“And on the 8th day, God looked down on his planned paradise and said, ‘I need a caretaker.’ So God made a farmer.” These words, spoken by Paul Harvey, were first delivered as a speech at the 1978 Future Farmers of America Convention. While this convention was the first place in which Harvey uttered this stirring speech, many individuals remember it as a Dodge Ram commercial that aired during the 2013 Super Bowl. The commercial features Harvey’s narration of his famous speech, which included descriptions of what farmers go through during their day, while playing a slideshow of images depicting hardworking farmers, their farms, and typical farm work. While the main objective of this commercial was to compare how a Dodge Ram was as hardworking and family oriented as an average farmer, it instead romanticized the image of the “typically American farmer.” Phrases such as “I need somebody with arms strong enough to rustle a calf and yet gentle enough to deliver his own grandchild,” “I need somebody willing to sit up all night with a newborn cold, and watch it die, then dry his eyes and say, ‘Maybe next year’,” and “… laugh, and then sigh, and then reply, with smiling eyes, when his son says that he wants to spend his life ‘doing what dad does,.” All these quotes matched with dramatic imagery show the world the romantic side of the agriculture industry. It fails to show the hardships and scares that most farmers face, and are currently facing more than ever today.
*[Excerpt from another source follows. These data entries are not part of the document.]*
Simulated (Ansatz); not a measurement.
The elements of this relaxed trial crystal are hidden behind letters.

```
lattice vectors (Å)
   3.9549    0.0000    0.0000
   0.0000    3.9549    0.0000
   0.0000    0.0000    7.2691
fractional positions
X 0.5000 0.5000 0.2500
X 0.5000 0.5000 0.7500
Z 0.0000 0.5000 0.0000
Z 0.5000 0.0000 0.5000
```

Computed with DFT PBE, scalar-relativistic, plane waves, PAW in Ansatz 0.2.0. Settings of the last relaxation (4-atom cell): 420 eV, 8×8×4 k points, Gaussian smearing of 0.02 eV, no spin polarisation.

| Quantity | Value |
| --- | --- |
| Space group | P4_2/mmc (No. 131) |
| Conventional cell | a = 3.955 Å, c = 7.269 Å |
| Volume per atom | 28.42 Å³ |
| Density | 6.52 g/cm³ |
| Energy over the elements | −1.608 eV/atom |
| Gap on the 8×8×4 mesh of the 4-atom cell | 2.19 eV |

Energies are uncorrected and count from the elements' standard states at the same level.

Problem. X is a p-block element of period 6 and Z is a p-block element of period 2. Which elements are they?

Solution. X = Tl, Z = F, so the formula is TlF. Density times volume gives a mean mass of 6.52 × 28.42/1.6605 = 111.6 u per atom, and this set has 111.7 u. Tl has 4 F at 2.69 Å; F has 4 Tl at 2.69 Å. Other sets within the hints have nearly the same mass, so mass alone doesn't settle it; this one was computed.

When people think of the agriculture industry, the images in their minds, due to the romanticized images in popular culture just like this speech, fail to accurately portray what it really entails. It is an industry far more complex than what an average individual believes it to be. Many Americans do not have an appreciation for it as they should. They believe that it’s a thriving industry that is doing great, but little do they know that for the past several years the nation has been suffering from a shortage of prime farmland (Coughlin 33-38). This decrease in number can be linked to three main factors: urbanization, soil conservation, and loss in labor. We as humans have lost the appreciation we used to have for the industry that for the industry our nation was not only founded on but greatly depends on. We need to increase consumer knowledge on the agriculture industry in order to increase awareness, support, and prevent further loss.
Over the years, a lot has changed in the history of the United States. Each year, new innovations and groundbreaking inventions are discovered, changing the way we live our daily lives. We have advanced from riding horses to having self-driven cars, from black and white films to three dimensional films, and from living in single leveled wooden buildings to living in communities with steel infrastructures as tall as the eye can see. We as humans are becoming more digitalized, more industrialized, and more urbanized. We have our sights set on the future, seeing what we can accomplish next, while leaving our old ways of life far in the past behind us. With this persistent race towards advancement and betterment, we are pushing away agriculture to the fringe of life.